I always felt, perhaps strangely, that I discovered Mahler for myself. I’d never even heard of Mahler before I went to study Music at University (thinking back, weirdly I didn’t really know very much about classical music at all…). Back in Leicester during the University holidays, I went to see the Philharmonia perform Mahler’s Fourth Symphony (for just £4) and fell in love with it instantly. I always felt like it was the first piece I discovered for myself – it wasn’t recommended by someone I knew, I didn’t learn about it from a teacher, I’d never (as far as I know) heard a snippet of it on tv. Since then, it’s been important to me, and I was absolutely delighted when I discovered I’d be playing in it with my orchestra. So here’s the programme I note I wrote for our concert.
Symphony No.4 – Gustav Mahler (1860-1911)
- Bedächtig, nicht eilen (Moderately, not rushed)
- In gemächlicher Bewegung, ohne Hast (Leisurely moving, without haste)
- Ruhevoll, poco adagio (Peacefully, somewhat slowly)
- Sehr behaglich (Very comfortably)
At sixty minutes, Mahler’s Fourth Symphony is by far his shortest. The symphony was written between 1899-1900, at a time when Mahler was living and working in Vienna – he was the Music Director of the Vienna Court Opera (now known as the Vienna State Opera). In fact, during Mahler’s lifetime he was better known as a conductor than a composer, and would only write during his holidays when he had escaped to the countryside. At this point in his life he was still a single man, and he met his future wife Alma in the November of 1901, the same month as this symphony’s premiere. They were to go on to have two children together.

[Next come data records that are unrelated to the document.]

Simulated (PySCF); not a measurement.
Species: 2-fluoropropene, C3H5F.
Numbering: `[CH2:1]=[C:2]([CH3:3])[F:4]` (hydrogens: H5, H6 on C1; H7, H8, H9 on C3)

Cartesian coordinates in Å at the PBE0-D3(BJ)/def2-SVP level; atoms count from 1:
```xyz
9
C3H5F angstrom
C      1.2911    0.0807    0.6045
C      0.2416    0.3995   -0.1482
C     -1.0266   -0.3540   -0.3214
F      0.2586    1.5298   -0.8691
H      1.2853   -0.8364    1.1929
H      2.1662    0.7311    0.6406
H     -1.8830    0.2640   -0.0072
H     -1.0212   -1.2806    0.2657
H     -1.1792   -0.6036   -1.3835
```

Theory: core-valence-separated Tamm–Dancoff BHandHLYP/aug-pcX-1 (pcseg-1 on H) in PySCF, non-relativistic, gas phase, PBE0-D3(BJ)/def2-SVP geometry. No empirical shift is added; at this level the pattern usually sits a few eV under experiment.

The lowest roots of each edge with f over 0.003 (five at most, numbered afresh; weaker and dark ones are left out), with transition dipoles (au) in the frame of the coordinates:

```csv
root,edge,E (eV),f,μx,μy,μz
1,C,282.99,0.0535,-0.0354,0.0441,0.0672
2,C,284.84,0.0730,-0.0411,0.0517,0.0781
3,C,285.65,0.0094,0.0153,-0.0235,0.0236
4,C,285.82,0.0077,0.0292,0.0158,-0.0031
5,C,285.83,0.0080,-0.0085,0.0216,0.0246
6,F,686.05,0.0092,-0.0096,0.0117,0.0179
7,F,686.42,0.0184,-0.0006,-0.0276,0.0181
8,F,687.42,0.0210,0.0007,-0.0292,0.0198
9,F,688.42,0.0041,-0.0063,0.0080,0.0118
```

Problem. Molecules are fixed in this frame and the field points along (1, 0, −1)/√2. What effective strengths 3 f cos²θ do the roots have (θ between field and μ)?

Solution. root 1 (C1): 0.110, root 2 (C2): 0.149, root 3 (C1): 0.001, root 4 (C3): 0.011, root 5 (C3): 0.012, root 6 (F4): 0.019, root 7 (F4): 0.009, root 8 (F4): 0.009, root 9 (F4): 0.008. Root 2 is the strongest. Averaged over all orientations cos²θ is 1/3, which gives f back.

Mahler’s connection to children throughout his life is drenched in sadness – eight of his siblings died in childhood, and his daughter Maria died of scarlet fever at the age of four. However, this piece paints a happy picture of a childhood view of heaven, with the fourth movement being based around Mahler’s song Das himmlische Leben (‘the Heavenly Life’). It is taken from Mahler’s settings of Des Knaben Wunderhorn (The Boy’s Magic Horn), a collection of German folk poems that he set to music several times throughout his life. The fourth movement had actually originally been written as a song with piano accompaniment in 1892, and much of the musical material in the symphony is drawn from it.
The symphony opens with sounds of winds and sleigh bells, reminiscent of winter in Vienna. In the playful and childlike movement we are introduced to the themes and their variations that we will hear throughout the symphony, from the lilting dance-like motifs, to the small moments of lullaby, and the folkish tunes played throughout the orchestra. On the surface there is a childlike naivety to much of the music. But under the surface of simplicity, there is complexity to the way the themes work together to weave the texture. The whirling and swirling continues, winding the movement forward to a happy finale.
The second movement is a scherzo, described as “a sort of uncanny fairytale” by Bruno Walter, Mahler’s assistant. Instruments pass around melodies and motifs, creating a creeping and twisted folk story feel with a lilting dance rhythm. The solo violin has a central role to this movement, and has been re-tuned up a tone to create a harsher sound. According to Alma Mahler, the inspiration came from a painting by Arnold Bocklin called “Self Portrait with death playing the Fiddle.”
Mahler thought this adagio was the best of his slow movements, and is in essence a theme and variations. He noted that the movement was inspired by church sculptures. There is a gorgeous stillness and simplicity, tugging at the heart strings then briefly bursting into joy before the end of the movement.
We go straight into the fourth movement, where all the previous themes are brought together as the soprano sings a childish picture of heaven. It is simple, tuneful and joyful. The harps confirm our heavenly setting, as the orchestra accompanies a, earnest song filled with cheer and peace.